Calder Quartet
Calder Quartet | Credit: Jesse Holland

I had the unnerving feeling, at the Calder Quartet’s concert for San Francisco Performances on Oct. 10, that I’d come back from intermission through the wrong door. The playing still dazzled — the Calder Quartet always does, whether in a cavernous tent at the Mendocino Music Festival or in a more intimate setting, as on Tuesday at Herbst Theatre. But the best music was behind us.

Timo Andres’s First Piano Quintet is a magnificent work, but his new quintet, The Great Span, written for the Calder and premiering this season, with Andres on piano, sounds like a composition that has been struggled with mightily.

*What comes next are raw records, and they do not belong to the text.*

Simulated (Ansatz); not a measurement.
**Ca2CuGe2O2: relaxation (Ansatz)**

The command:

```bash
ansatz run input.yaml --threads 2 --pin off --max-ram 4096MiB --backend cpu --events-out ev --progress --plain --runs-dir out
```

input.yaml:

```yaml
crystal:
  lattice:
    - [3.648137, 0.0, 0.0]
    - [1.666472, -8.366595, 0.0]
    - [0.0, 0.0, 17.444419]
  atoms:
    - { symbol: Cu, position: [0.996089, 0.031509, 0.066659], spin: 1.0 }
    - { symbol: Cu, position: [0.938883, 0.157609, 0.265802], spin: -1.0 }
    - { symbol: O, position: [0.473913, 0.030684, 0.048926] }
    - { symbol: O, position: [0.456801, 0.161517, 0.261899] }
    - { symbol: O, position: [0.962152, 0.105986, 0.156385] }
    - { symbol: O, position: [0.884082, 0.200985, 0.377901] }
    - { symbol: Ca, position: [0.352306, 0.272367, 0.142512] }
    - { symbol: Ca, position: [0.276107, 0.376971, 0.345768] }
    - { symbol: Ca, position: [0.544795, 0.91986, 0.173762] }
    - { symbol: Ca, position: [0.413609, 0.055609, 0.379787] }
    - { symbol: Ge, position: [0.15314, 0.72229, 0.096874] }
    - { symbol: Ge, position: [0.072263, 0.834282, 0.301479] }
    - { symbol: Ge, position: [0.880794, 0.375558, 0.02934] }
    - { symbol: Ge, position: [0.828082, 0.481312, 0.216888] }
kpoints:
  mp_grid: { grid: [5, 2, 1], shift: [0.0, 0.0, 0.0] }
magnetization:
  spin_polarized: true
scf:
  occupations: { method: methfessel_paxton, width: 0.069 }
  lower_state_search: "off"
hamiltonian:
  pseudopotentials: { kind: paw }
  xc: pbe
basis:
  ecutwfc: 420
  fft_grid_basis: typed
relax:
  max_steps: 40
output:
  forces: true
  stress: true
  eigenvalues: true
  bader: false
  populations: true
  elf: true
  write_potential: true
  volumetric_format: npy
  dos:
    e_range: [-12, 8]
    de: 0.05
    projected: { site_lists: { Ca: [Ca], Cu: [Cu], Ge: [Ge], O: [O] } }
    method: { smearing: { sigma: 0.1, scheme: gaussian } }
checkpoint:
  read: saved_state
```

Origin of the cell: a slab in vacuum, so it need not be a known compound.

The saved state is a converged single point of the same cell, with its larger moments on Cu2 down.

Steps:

Moments are grabbing: thrumming pizzicato, opaque drones, spangling major-minor chords. Andres, born in 1985 in Palo Alto, is a fine orchestrator; under his pen five voices can sound like many more. Faltering in both concept and pacing, though, this quintet is a mere hodgepodge. Listening to it is like shopping: plenty of options, but when nothing in particular stands out, you go home emptyhanded. And neither would you likely buy Ann Southam’s Remembering Schubert, a piano piece heavy like a soup spoon in sorbet, also on the second half.

Timo Andres
Timo Andres | Credit: Michael Wilson

On the first half, though, was Andres’s joyful, inventive string quartet Machine, Learning. He described the 2019 work, also a Calder commission, as music that, chewing over a series of intervals, generates itself. But don’t get the wrong impression. This is warm, approachable music. You get the sense that Andres loves the classical tradition.

Novel sonic effects add dimension to the post-minimalist textures of the first movement, “Light Weight.” But it’s the next movement, “Hammerspace,” where Andres really gets creative. The movement’s title refers to the dimension in a cartoon gag from which characters seem to pull objects out of thin air. You can practically see the gutters between the comic-book panels as the two duets jig, the inner voices’ drones setting off the singsong trochee of the outer voices. Then, the music swells, venturing, with a theatrical spirit reminiscent of Thomas Adès, to Puccinis O mio babbino caro.” The final cadence is wacky and exquisite. The third movement, “Earthly Bodies,” is a sweet chorale — a passacaglia? A sarabande? Uncategorizable from just one listen, but it’s familiar, comforting yet not cloying. It’s obvious that the final resolution will repeat, wonderful when it does.

Under violinists Benjamin Jacobson and Tereza Stanislav, violist Jonathan Moerschel, and cellist Eric Byers, every line of Franz Schuberts RosamundeQuartet was spotless and unwavering, as if revealed by the peeling back of painter’s tape. That’s not to say that the Calder’s performance was ascetic. Choice indulgences, such as Jacobson’s breathless style of bowing in the first movement’s usually sober theme, played up the work’s romantic characteristics. The Andante, often interpreted as a kind of pale, convalescent pavane, was here a full-bodied song.

Occasionally, we could have used more time to appreciate Schubert’s genius. I nearly missed the capricious elaboration that creates an odd-length phrase in the first movement’s recapitulation, and the ground could have dropped just a bit more when, in the morbid minuet, the harmony plunges into a haunting parallel dimension. On the other hand, it’s not unwise for an inherently repetitive movement to move along. The finale sparkled. I listened as if standing at the plinth of a great monument, hoping not to scuff the floor with my presence.